Because I’m narcissistic I thought it would be interesting to look at the best guys that have shared a name with me.

10. David PATERSON 

Most people don’t know who he is, but he’s the governor of New York. You might say “but what’s so great about that?” and I would answer with “he’s blind.” Impressive stuff. I’m fully sighted and I’m not even the governor of my bedroom. 

9. David BECKHAM

Super famous for some reason… Oh right, he plays soccer occasionally. He made the list because a) he’s famous and b) he’s got that brooding/sexy look but when he talks he sounds like a 1920s newspaper boy. Whenever he talks I just expect him to say “five cents to read about the arrest of Capone!” and then some guy buys the paper and reads it and goes “wait a sec, there’s nothing about Capone in here” and then Beckham runs away laughing as the man shakes his fist. 

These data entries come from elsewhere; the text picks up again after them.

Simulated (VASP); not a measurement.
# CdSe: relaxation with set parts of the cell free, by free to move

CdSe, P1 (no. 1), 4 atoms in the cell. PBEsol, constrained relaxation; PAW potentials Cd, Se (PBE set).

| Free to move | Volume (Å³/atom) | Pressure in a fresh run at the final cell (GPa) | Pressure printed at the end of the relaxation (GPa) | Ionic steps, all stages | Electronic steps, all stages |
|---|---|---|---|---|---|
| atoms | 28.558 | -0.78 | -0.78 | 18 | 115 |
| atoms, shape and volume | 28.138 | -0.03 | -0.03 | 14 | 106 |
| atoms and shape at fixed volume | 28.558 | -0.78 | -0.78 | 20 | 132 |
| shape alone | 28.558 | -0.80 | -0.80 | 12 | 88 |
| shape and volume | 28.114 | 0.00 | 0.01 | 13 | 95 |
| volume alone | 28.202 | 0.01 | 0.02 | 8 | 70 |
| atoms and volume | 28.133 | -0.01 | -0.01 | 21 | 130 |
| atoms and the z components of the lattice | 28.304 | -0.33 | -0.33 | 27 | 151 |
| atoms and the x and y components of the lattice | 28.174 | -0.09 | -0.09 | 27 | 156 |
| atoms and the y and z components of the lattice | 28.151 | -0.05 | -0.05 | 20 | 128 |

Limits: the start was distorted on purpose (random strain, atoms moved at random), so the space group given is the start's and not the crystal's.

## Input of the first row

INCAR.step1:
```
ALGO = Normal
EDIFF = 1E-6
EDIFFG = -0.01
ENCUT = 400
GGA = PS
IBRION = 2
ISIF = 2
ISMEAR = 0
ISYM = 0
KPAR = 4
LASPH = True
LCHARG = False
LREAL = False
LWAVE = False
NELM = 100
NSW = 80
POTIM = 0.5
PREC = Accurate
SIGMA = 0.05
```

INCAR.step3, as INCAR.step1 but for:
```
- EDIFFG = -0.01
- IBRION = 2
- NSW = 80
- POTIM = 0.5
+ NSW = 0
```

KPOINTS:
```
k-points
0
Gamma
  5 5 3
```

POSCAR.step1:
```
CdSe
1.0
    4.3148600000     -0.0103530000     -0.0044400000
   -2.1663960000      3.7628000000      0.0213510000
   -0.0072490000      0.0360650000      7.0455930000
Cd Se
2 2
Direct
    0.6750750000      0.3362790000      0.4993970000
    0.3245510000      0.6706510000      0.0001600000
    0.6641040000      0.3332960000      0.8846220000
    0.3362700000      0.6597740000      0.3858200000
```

8. David AFTER THE DENTIST

Is this real life? Yes David, it is.

7. David CROSS

Makes the list because of he is a never-nude. If you don’t understand the reference do yourself a favour and go watch Arrested Development. 

6. David SCHWIMMER

Ross was the best character on Friends. There I said it. Phoebe was clearly the worst, Joey was too one dimensional, Monica and Rachel cancel each other out, and Chandler was too overtly funny. The first few seasons Ross wasn’t great. Crazy Ross on the other hand, pure magic. “Unagi,” the leather pants, the teeth bleaching, his turkey sandwich. So good.

5. Davy JONES

Am I referring to the mythical octopus-faced character from Pirates of the Caribbean, or the lead singer of The Monkees? Answer: both. 

4. David BOWIE

Fun fact, David Bowie could have been included in the battle for Davy Jones supremacy at #5 because his real name is David Jones. But he’s awesome enough to have his own spot on the list. Best songs: Changes, Ziggy Stardust, and Space Oddity. Worst Decisions: fucking Mick Jagger, and over forty years of sexual ambiguity. 

3. David FINCHER

The best director in Hollywood. Se7en, Fight Club, Zodiac, The Social Network are some of my favourite movies. Aside from Panic Room, the man has yet to make a bad film. 

2. David DUCHOVNY 

What’s not to love? If he is anything like his character in Californication, (and according to his sex addiction, he is) he’s one of the coolest dudes in the world. Funny, wry, and from a completely objective hetero point of view he has aged exceptionally well (he’s 50). As a David, he’s what I aspire to be.

1. KING David

The one that defined the name. As a boy he took down Goliath. As a man he was King of Israel. As a statue he is 17 feet tall and naked. What a badass.